IT bellwether International Business Machines Corp. (IBM) is set to release its fourth-quarter of 2009 earnings on Jan. 19. We do not expect the earnings to be a major catalyst for the stock price movement, but our focus will be on its guidance for fiscal 2010, which could drive the stock price.

Historically, the company’s earnings have consistently surpassed the Zacks Consensus Estimate, and IBM has raised its guidance for almost every quarter in the last two years. During the third quarter, IBM raised its earnings outlook for fiscal 2009, the second time in the past year, and expects full-year earnings of at least $9.85 per share, up from the previous forecast of $9.70. The Zacks Consensus Estimate calls for earnings of $9.88 per share for fiscal 2009.

IBM is not expected to produce any earnings surprise in the coming quarters. For the upcoming quarter, the Zacks Consensus Estimate is $3.47 per share. Consequently, price movement is likely to be limited in the near-term.

IBM also expects to return to revenue growth in the fourth quarter. The company also expects 2009 pre-tax income for its software and services businesses to grow at double-digit rates, to around $8 billion.
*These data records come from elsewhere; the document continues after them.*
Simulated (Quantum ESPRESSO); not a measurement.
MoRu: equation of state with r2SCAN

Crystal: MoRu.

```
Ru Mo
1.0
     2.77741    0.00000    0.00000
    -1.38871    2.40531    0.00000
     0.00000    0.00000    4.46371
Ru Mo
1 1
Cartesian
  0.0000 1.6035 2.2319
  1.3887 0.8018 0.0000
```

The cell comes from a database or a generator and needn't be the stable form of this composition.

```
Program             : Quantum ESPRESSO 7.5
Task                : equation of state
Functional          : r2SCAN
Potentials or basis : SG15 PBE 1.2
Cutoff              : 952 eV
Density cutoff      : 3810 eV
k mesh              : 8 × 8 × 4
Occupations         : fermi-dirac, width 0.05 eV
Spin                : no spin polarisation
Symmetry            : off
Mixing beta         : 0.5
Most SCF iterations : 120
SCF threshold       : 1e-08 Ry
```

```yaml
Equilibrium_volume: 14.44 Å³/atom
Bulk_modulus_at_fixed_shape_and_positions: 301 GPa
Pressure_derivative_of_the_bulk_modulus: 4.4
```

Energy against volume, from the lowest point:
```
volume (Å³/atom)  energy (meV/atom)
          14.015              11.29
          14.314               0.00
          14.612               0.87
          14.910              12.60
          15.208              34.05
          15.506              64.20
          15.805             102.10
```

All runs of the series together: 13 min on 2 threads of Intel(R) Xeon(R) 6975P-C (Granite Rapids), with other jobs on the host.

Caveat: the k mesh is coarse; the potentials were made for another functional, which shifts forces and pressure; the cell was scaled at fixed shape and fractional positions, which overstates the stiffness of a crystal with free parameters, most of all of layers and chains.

While we believe that IBM is a fundamentally sound company with a strong market position, we anticipate some near-term hurdles. We believe that the overall demand environment could limit the stock’s relative appreciation in the near term. However, we also expect the company to benefit from the revival in IT spending.

We remain optimistic on the company’s long-term growth, and expect it to post stronger results in 2010 due to cost cutting and a shift to higher margin software and services business. Management stated that IBM is well on course to deliver an EPS of $10 to $11 in 2010. We expect further upside in IBM’s share price and advise stockholders to wait for a favorable exit point.

IBM faces competition from some of its top competitors, such as Hewlett-Packard Co. (HPQ), Cisco Systems Inc. (CSCO) and Dell Inc. (DELL).
 
While IBM stands to benefit from its strong liquidity position, operational efficiency, substantial free cash flow and earnings momentum, low growth in some of its segments and rising pressure in its Services business could impede IBM’s growth overall. We maintain our Neutral recommendation on IBM with a $134 price target. Currently, the stock maintains its Zacks #3 Rank, which translates to a short-term Neutral rating.